Charles Denyer is a senior manager with DuPont & Morgan LLP, a national provider for attestation and compliances service for the real estate finance industry. Firmwide services include SAS 70 attestation, Regulation AB compliance, real estate consulting, tax consulting, IT consulting and compliance, along with other specialty areas. To learn more, visit the firm at www.dupontmorgan.com.

Regulation AB is a comprehensive set of new rules and amendments which address the registration, disclosure and reporting requirements for asset-backed securities under the Securities Act of 1933 and the Securities Exchange Act of 1934. With the asset-backed security sector being a relatively new and fast-growing component of the U.S. capital markets, regulators and industry professionals alike sought to bring about transparency and clarity regarding registration, disclosure and reporting requirements for asset backed securities.

Understanding Item 1122

One of the most contentious issues currently facing the ABS industry is Regulation AB Item 1122 compliance for servicers. Considered costly, time-consuming and laborious by many, Item 1122, titled "Report on Assessment of Compliance with Servicing Criteria for ABS and Accountant's Attestation," also commonly called "Section 1122 or Item 1122" by many in the industry, consists of a number of activities that must be undertaken by servicers for ensuring they meet compliance for Regulation AB. Item 1122 should not be regarded as a simple, standalone process; rather it is a multifaceted, collaborative effort by servicers that yields a number of deliverables throughout various stages of the 1122 roadmap to compliance. Because of the sheer growth of asset-backed securities, the Securities and Exchange Commission clearly recognized the important role servicer's play, stating that "... one of the most important elements affecting an investor's assessment of a particular asset-backed security is the performance of the servicer ..."

Item 1122 puts forth a number of requirements that must be undertaken and achieved, culminating with two deliverables that are to be included with Form 10-K filings. These two deliverables, one a collection of statements and a brief assessment, the other, an actual attestation report, are collectively known as Form 10-K Reports on Assessments of Compliance with Servicing Criteria and Accountant's Attestation. These two reports should be looked upon as the final deliverables in the overall Item 1122 roadmap to compliance for servicers.

So What's the Problem?

Many servicers have pushed back on Regulation AB Item 1122 compliance, either out of not having a clear understanding of its requirements along with the supposedly high costs of becoming compliant. The problem is that if the current water-cooler talk holds true and a vast number of servicers in the ABS market are not Item 1122 compliant, there could be consequences. Though the SEC has not issued any penalties directly aimed at servicers for noncompliance, self-registration suspension could become a hot topic when the first Form 10-K reports are due in with their assessment and attestation reports.

USAP: The End of an Era

Unfortunately, servicers cannot rely on the antiquated USAP report for sufficing for Regulation AB compliance. Thus, at the heart of Item 1122 is the newly adopted servicing criteria put forth by the SEC. The minimum servicing criteria as outlined in Regulation AB for Item 1122 consist of four main categories:

* General Servicing Considerations

* Cash Collection and Administration

* Investor Remittances and Reporting

* Pool Asset Administration

These categories describe major components of the servicing function, with each category containing servicing criteria that have been designed to have general applicability to the servicing of all asset-backed securities.

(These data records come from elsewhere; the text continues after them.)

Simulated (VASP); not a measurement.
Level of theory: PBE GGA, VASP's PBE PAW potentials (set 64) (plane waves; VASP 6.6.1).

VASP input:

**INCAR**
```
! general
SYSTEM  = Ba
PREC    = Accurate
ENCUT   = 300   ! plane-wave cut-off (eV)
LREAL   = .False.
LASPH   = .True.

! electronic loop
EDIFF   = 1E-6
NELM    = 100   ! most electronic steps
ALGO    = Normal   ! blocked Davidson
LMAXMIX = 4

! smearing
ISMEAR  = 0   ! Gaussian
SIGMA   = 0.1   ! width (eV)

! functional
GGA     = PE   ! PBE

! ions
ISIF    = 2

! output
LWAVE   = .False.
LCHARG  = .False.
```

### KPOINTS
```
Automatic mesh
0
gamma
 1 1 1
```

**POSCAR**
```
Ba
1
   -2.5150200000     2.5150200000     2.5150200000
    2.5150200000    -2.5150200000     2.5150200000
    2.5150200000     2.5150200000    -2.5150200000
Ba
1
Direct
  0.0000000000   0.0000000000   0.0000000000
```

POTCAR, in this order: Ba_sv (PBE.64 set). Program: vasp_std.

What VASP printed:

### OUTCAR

These newly adopted minimum servicing criteria are geared towards today's ever-growing and complex asset-backed securities industry. Previous servicing criteria, such as the USAP audit, was simply "... not designed for the breadth of asset classes included in ABS offerings ... and does not address aspects of the servicing function that may be important in servicing asset-backed securities."

Additionally, these newly adopted servicing criteria are much more in-depth and far-reaching than that of the Uniform Single Attestation Program, known as USAP. According to the SEC, the USAP has "... significant limitations in the context of ABS reporting."

* Some of the USAP criteria may not be applicable to other asset types, such as criteria regarding property tax escrow accounts.

* Because it was written to address compliance criteria for residential mortgages, it does not adequately address other ABS areas, such as auto loans.

* There is no consistency as to which USAP criteria are applied to a particular asset type outside of residential mortgages. Thus, the list of exceptions varies from issuer to issuer.

* Rarely in the USAP is substituted criteria included that would be relevant to that asset class.

* The USAP does not clearly address the totality of activities and parties involved in servicing an ABS transaction.

Where to From Here?

It is imperative that servicers begin to take Regulation AB Item 1122 and Item 1123 compliance seriously. Continued noncompliance will only further the problem, requiring additional costs and time. Additionally, specialty firms for Regulation AB compliance are beginning to emerge and are thus likely a cost-effective alternative to larger, national firms.